Wednesday, March 24, 2010

Out of the loop?

I feel like the flow of information isn't trickling down to me, no matter how hard I reach to take a sip of it.
For the fifth time this semester, I went to one of my classes, only to find it either rescheduled or canceled- I still don't know which. For most courses, this would be no major deal, and, in fact, a break. However, attendance in this class is semi-optional, and you are graded based on how many hours you spend in the course. I cannot get these required hours if I am continuously left out of the loop. Most school days, I have another class during the available hours of this course, so I have to use my time well and schedule things in a way to get there when I can. This is difficult to do when hours are suddenly changed or it is canceled without me knowing.
Further more, there have been some specific opportunities for those to become further involved with AUM activities dealing with my major. Know how I eventually found out about those activities? I stumbled into a group doing them during what I THOUGHT was supposed to be hours set aside for the fore-mentioned course that constantly eludes my grasp and my schedule.

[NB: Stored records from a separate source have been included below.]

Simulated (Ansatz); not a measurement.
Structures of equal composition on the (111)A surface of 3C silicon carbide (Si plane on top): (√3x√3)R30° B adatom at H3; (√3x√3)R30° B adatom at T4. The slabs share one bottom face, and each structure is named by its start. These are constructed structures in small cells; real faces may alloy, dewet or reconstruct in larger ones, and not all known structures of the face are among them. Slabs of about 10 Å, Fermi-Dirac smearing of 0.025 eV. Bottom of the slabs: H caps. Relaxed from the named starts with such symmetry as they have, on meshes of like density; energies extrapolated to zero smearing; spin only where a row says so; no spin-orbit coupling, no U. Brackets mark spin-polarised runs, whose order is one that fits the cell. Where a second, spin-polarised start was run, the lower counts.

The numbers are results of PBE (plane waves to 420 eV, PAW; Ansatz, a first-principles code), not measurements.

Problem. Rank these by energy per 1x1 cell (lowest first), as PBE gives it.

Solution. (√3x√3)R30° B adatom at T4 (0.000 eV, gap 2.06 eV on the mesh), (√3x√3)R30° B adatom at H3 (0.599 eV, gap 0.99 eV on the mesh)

In any case, I think I'm getting depressed and discouraged. I am sleeping much more than normal, and I sleep right through alarm clocks and, even worse, a fire alarm during a drill. Last semester I had apparently developed the habit of sleep-walking (much to the humor of friends that would find me doing so), but that was due to a lack of sleep.
I keep putting off the fact that I think I need to see the counselor at AUM. I need to get that done... I swear, it's SOMEWHERE on my To Do list. Along with wash the dishes, do laundry, and reading.